Mike Stevens | Aug 14, 2009

FOLLOWING LAST MONTH'S decision to form an integrated automotive group that combines Volkswagen and Porsche, VW has agreed to take up a 42 percent stake in Porsche.

The shares will cost Volkswagen up to 3.3 billion euros (AU$5.5b). Martin Winterkorn - CEO of Volkswagen - is tipped to run the new corporation.

Winterkorn described the deal as a "new era" for both companies, with Porsche joining Volkswagen's stable of brands that include Audi, Bentley, Bugatti, Skoda, Seat and Lamborghini.

"Porsche is a real enrichment for our company's portfolio," Winterkorn told Reuters.

The boards of Volkswagen AG and Porsche SE are meeting today to discuss the details of the merger, which will include the Gulf state of Qatar buying 17 percent of Volkswagen, making it the third biggest investor in Europe's largest carmaker.

The Porsche and Piech families will retain their positions as Porsche's major shareholders, and Volkswagen's home state of Lower Saxony - which owns 20 percent of VW - will hold onto two positions on the company's supervisory board.

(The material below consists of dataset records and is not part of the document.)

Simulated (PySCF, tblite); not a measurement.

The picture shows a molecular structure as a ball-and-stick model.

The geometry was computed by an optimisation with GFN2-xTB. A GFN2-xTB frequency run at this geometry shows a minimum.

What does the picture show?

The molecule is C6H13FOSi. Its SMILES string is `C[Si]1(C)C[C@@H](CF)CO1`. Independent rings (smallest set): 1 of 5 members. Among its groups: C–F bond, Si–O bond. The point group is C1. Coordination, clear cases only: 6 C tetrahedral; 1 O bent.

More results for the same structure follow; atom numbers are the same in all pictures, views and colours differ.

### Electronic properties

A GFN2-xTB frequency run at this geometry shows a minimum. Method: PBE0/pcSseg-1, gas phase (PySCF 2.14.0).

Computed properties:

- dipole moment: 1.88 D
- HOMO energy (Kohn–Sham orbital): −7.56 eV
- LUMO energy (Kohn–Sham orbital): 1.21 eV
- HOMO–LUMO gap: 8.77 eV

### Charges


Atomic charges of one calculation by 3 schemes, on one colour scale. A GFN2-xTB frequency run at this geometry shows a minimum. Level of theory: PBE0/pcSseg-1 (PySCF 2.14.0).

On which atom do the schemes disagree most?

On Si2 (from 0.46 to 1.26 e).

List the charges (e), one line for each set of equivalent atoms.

Industry analysts believe that the combined Volkswagen-Porsche entity - which some speculate may revive the 'Auto Union' name - could position itself to overtake Toyota as the world's number one carmaker sooner than Volkswagen's 2018 target.

“This merger implies huge synergies,” Stefan Bratzel, Head of the Center for Automotive Research Institute in Bergisch-Gladbach, Germany, told Bloomberg.

“Together, Volkswagen and Porsche can carve up the world’s car markets.”